Choosing a solid firm to trade with can make or break your strategy. You need a trading firm that will get out of your way and let you execute on your ideas—not hold you back with fees, hidden costs, or a lack of investment availability.
But you also want a company you can count on. Sometimes, markets get weird. You want a company that's strong enough to keep delivering on the trading services you need, even if something totally unexpected happens in the world.
With so many potential options to choose from, here are 5 questions to ask as you're deciding where to open your trading account.
1. Do you have to pay any fees?
Let's start with the easy stuff: Why pay for trading if you don't have to?
At Fidelity, for example, you pay $0 commissions when trading US stocks, exchange-traded funds (ETFs), and options online, and $0 account fees for brokerage accounts, i.e., the typical type of taxable account that's commonly used for trading.1 (Read more about our fee structure.)
In addition to the obvious fees, be sure to check for expenses that can be harder to spot. If you might be investing in funds, for example, consider expense ratios, which are taken out of your investment on an ongoing basis. Fidelity offers index mutual funds with zero expense ratios.2 And some trading firms earn extra money by sending your orders to certain specific trading partners (it's called "payment for order flow") which has the potential to eat into your trading return.

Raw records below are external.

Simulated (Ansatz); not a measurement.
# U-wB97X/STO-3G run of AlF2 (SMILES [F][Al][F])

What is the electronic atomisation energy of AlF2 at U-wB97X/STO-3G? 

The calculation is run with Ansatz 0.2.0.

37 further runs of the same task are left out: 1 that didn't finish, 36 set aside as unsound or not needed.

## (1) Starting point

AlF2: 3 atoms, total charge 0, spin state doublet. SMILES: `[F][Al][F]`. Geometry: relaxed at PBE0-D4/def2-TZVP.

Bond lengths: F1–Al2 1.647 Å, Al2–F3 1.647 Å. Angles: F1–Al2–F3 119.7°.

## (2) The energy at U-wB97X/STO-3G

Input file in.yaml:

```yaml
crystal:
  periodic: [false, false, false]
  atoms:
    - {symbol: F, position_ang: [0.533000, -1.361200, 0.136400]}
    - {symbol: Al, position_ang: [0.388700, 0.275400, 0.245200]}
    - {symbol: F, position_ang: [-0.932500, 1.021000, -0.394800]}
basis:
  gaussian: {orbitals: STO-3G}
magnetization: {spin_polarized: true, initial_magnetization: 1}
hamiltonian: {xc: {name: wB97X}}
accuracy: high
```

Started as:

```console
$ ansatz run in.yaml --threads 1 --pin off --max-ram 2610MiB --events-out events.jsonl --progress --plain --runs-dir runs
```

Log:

The lower your fees, commissions, and other costs, the more money you have actually invested and working for you. And that's the whole point, right?
2. Can you get started without a lot of money?
You need a trading firm that can help real-life you, today, not your imaginary future self who already owns a yacht.
That's why you should consider checking whether there are any minimums for opening a trading account. At Fidelity, for example, there are zero minimums for opening or maintaining an account.
Remember also that there can be minimums for some investment options. With many trading firms, if you're buying stocks or ETFs, the minimum amount you can invest in is one share. However, Fidelity offers fractional shares, letting you invest with literally as little as $1. And unlike some trading firms that offer fractional shares only on a limited list of investments, at Fidelity you can buy fractional shares of more than 7,000 US stocks and ETFs. (Learn more about how fractional shares work and trading Stocks by the Slice™ with Fidelity.)
3. Is it easy to get up and running?
Placing a trade shouldn't be any more complicated than other purchases you make online. Consider whether a company's trading app makes the experience seamless and easy to navigate.
At Fidelity, we recently redesigned our trading app so that it's simpler and faster for you to get the information you need and place trades when you want to. We also added in-app help if you ever need it, so you don't have to go to "trading school" if you don't want to.
4. Are there tools if you want to dig deeper?
Maybe you already have your own trusted sources for insights and analysis on investments. But it never hurts to keep your ear to the ground, so you know what the rest of the market is saying. When you're evaluating trading firms, check what kinds of intelligence they offer.
For example, if you're looking for a quick pulse on a stock, the equity summary score available through Fidelity can tell you whether or not the experts think that the stock you're considering is worth buying. Our Social Sentiment score can tell you how the Twitterverse (and more) is feeling about a stock. And if you want to go even deeper, we have research, tools, and more that can help.
The market is always innovating, and to survive and succeed, traders often have to adapt too. So consider whether your trading company offers opportunities to keep upping your game. At Fidelity, we have a wide selection of quick-hit and in-depth videos, articles, and podcasts from industry experts and professionals on investing ideas and strategies. Whether you want instant answers or weekly classes—on your time or in real time—we're here to help you keep learning.
5. Are services backed by a solid company?
When it comes to handling your money, the last thing you want is a rookie. Consider whether a given company is financially stable, has survived through scary markets and lived to tell the tale, and has a proven track record of being able to continue to fill customers' orders even when the market's having a fit.
Think about whether it has the resources to answer your questions or handle more complex requests, should you ever have them. And check what objective experts say about its capabilities, like whether it's ranked well in the industry. (Humblebrag alert: Our trophy cupboard of awards has been getting a bit crowded lately.)
Ultimately, when choosing where to open your account, you may not even have to compromise. You may be able to find a choice that offers low costs and great service, and that can meet the needs you have today—but also the ones you may have tomorrow.